But for the former senior professor at Stanford who took up the dean’s job at Chicago on January 1, taking over such a well-run school will inevitably make it hard for him to stamp his mark.
That should be a drawback. But Prof Kumar, at 43 years old one of the youngest deans on the circuit, seems unperturbed. Indeed, he is forging ahead regardless. “When you go to a school that is functioning very well there are no immediate fires to fight. But that is not an excuse for inaction,” he explains.
And the school is functioning very well; indeed, it has been on a roll for the past decade. Its reputation reached legendary proportions in 2008 when it received what is still the largest ever single business school donation – of $300m – from alumnus David Booth and completed a rebranding campaign that was the stuff of case studies. The school has also topped the Bloomberg BusinessWeek rankings of US schools since 2006.

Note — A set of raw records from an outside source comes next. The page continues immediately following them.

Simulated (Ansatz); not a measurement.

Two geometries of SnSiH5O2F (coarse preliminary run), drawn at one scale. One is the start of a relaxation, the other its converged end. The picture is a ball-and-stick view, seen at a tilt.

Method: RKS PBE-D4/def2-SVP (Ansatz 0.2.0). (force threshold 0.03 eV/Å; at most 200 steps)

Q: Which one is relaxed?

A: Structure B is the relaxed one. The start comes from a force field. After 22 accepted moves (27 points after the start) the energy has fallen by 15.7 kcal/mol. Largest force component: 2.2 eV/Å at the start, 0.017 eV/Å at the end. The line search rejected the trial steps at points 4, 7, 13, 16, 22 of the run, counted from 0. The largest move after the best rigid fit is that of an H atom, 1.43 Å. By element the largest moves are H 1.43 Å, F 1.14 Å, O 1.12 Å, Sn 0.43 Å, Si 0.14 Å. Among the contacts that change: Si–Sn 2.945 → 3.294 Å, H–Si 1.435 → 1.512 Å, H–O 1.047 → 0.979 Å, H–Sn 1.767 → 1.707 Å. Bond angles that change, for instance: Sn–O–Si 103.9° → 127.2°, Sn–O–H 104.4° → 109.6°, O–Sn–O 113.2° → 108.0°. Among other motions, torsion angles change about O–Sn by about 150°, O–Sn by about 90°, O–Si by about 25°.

But action is already the mantra for the new dean. His first challenge, he says has been to get to know the school’s alumni. With 45,000 of them worldwide, that is no mean feat, but he reports that “things are going well” – in his first six months in the job he has already visited alumni in London twice. And one of his first tasks has been to launch a strategic review of the school for, as he says, “The change in leadership is the natural time to take stock.”
One of the biggest questions for the review will be the future of the school’s overseas campuses – Booth has campuses in Chicago, London and Singapore. One obvious assumption is that the business school, replete with Booth funding, is looking for the site of a fourth campus. Prof Kumar’s background – he was born and largely educated in India – combined with the fact that the main university has plans for a centre in India, would suggest this as the preferred location. But Prof Kumar is adamant that the establishment of a fourth campus is no foregone conclusion. “I don’t want to prejudice the outcome of the assessment, but it is not just to select a new site for a campus.”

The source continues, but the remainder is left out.